CNN is reporting that 50,000 voters in Georgia have been flagged as mismatches in the state voter database, and that thousands of them may not have their votes counted this year. Kyla Berry is one of these voters:
The letter, which was dated October 2, gave her a week from the time it was dated to prove her citizenship. There was a problem, though -- the letter was postmarked October 9.
"It was the most bizarre thing. I immediately called my mother and asked her to send me my birth certificate, and then I was like, 'It's too late, apparently,' " Berry said.

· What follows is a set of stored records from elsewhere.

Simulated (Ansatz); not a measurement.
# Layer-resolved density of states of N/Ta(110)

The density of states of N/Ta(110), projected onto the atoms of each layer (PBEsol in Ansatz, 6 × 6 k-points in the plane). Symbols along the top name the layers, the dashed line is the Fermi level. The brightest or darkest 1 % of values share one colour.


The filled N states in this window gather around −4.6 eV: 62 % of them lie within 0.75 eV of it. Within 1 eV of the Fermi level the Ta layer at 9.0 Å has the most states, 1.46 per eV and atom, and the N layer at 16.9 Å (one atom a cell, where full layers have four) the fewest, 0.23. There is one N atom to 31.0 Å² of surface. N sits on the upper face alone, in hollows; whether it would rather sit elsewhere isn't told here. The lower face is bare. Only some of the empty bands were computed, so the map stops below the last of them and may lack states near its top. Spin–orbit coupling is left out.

Berry is one of more than 50,000 registered Georgia voters who have been "flagged" because of a computer mismatch in their personal identification information. At least 4,500 of those people are having their citizenship questioned and the burden is on them to prove eligibility to vote.
It is, of course, illegal to purge voters from the rolls within 90 days of an election, so there's no reason why Berry should have been receiving a letter on October 2 telling her to prove her citizenship. Republican Secretary of State Karen Handel says this isn't "voter suppression" but that's absurd. Not only is it voter suppression, it's blatantly illegal. Moreover, Georgia has been using the Social Security Administration database to match voter information -- essentially the most flawed method they could possibly use. In 2007, the SSA admitted that of 2.6 million voter registration records submitted to the SSA, nearly half resulted in a failed match.
Handel's lip service about provisional ballots is also plainly transparent. On average, states count less than half of their provisional ballots, so between illegal purging, the use of flawed databases to match voters and insisting that eligible voters cast provisional ballots rather than real ones, Handel is doing a bang-up job of suppressing the vote.